Okay, so, the Congressional Budget Office estimates that the amnesty bill being debated will add 10 million people to the US, over and above the 10 million we'd get from current immigration law and *not* including amnestied illegals, over the next ten years.

California has about 1/4 of the immigration population, so we could expect 2.5 million *more* people than the 2.5 million we'd already be getting. That's almost another OC.

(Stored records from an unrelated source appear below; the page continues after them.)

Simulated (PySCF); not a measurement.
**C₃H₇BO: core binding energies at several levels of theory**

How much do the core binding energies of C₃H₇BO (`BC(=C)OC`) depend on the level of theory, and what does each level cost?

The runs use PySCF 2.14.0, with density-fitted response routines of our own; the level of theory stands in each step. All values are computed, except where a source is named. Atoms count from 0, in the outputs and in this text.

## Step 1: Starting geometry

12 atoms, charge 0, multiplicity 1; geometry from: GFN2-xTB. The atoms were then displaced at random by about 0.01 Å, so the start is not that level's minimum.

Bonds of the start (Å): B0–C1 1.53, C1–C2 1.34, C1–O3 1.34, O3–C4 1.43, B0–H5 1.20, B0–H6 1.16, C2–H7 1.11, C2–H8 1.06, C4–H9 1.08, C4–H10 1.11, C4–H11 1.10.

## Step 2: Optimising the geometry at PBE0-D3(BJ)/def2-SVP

So, my question to 'environmentalists' and 'save trestles' types is -- where will this people live? And where are the roads to get them from home to work and school going to be built? Are the 3 families per single family dwelling (a la Santa Ana ) going to be 4 families per single family dwelling? Will there be more 'development' in the 909 and 951? And if so, how will people get to their jobs without roads -- cause surely a lot of them will have to commute.

LarryS22
LarryS22

Hope that the surfers not living right next to Trestles enjoy sitting in traffic in south OC.  Because they're going to be doing that for many years to come now that they've "defeated" the toll road.  I guess the locals have succeded once again in keeping their private beach all to themselves.  That's really what this is all about.

JGlanton
JGlanton topcommenter

@LarryS22  Yep. It's the rule. NIMBYism cloaked as environmentalism is the most effective way to stop progress. And keep a dumbass toll road stopped in the middle of nowhere so it takes at least 20-30 minutes of traffic to get to the 5.